IREE Backend Execution

PCP uses the IREE Runtime (src/backends/iree.zig) for robust, production-grade execution across all hardware targets.

WorkerBackend Interface

The WorkerBackend struct provides a generic interface:

pub const VTable = struct {
    executeTrainingStep: *const fn(
        ptr: *anyopaque,
        artifact: []const u8,    // VMFB bytes
        inputs: [][]const u8,    // Raw tensor bytes
        shapes: [][]const i64    // Tensor dimensions
    ) anyerror![][]u8,
    deinit: *const fn(ptr: *anyopaque) void,
};

IREE Implementation

The IreeBackend handles:

  • Instance & Device Creation: Initializes drivers (cuda, hip, vulkan, local-sync)
  • Session Management: Loads VMFB modules
  • Tensor Marshalling: Zero-copy (where possible) transfer of data between Host and Device using iree_hal_buffer_view

Supported Backends:

  • CUDA: NVIDIA GPUs (A100, H100, etc.)
  • ROCm/HIP: AMD GPUs (MI300X, MI250X)
  • Metal: Apple Silicon
  • Vulkan: Cross-platform
  • CPU: Fallback

Device Selection

The backend uses the IREE HAL Driver API (iree_hal_driver_create_device_by_ordinal) to explicitly bind workers to specific GPU indices (0, 1, 2...) based on the assignment from the Node Manager.

Per-Worker Compilation

The Shepherd compiles separate VMFB artifacts for each unique (backend, amd_target) combination. This enables heterogeneous clusters where workers with different GPU architectures participate in the same training session.

Networking Protocol

PCP uses a hybrid networking approach:

Control Plane (Supervisor <-> Shepherd)

  • Format: JSON-only messages.
  • Purpose: Handshakes, Heartbeats, and Restart commands (MessageType.RESTART_WORKER).
  • Persistence: Connection remains open even if the Worker process crashes.

Data Plane (Worker <-> Shepherd)

  • Format: JSON envelope with embedded Base64-encoded Cap'n Proto blobs.
  • Purpose: Transmission of VMFB artifacts, tensor parameters, and gradients.

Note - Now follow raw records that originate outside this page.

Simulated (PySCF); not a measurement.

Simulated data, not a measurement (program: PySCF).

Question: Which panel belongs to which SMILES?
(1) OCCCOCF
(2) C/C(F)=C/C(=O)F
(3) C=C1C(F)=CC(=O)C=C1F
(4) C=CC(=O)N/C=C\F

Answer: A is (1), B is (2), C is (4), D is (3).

Heavy tensor data (Model parameters, Gradients) is serialized using Cap'n Proto (src/network/protocol.capnp).

Benefits:

  • Zero-Copy Deserialization: Cap'n Proto allows reading data directly from the network buffer
  • Base64 Wrapping: Binary Cap'n Proto payloads are Base64 encoded and embedded in the JSON envelope for simplified socket handling

Message Envelope Structure:

pub const MessageEnvelope = struct {
    sender_node: NodeId,
    recipient_node: NodeId,
    msg_type: []const u8,        // e.g., "InnerLoopComplete"
    data: std.json.Value,        // Contains Base64 encoded Cap'n Proto blob
};

Monitoring

TUI Dashboard (src/dashboard.zig)

A terminal-based dashboard runs on a separate thread in the Shepherd process. It renders:

  • Status Box: Current state (Initializing, Running, Completed)
  • Workers Table: ID, Backend (CUDA/ROCm/CPU), IP Address, and Status
  • Metrics: Loss history graph, Throughput (Tokens/sec), Epoch time
pub const Dashboard = struct {
    pub fn init(allocator: Allocator) !Self
    pub fn runDashboard() !void
};

Metrics Collection (src/monitoring.zig)

A thread-safe global monitor (TrainingMonitor) aggregates statistics from the Shepherd controller without blocking the training loop.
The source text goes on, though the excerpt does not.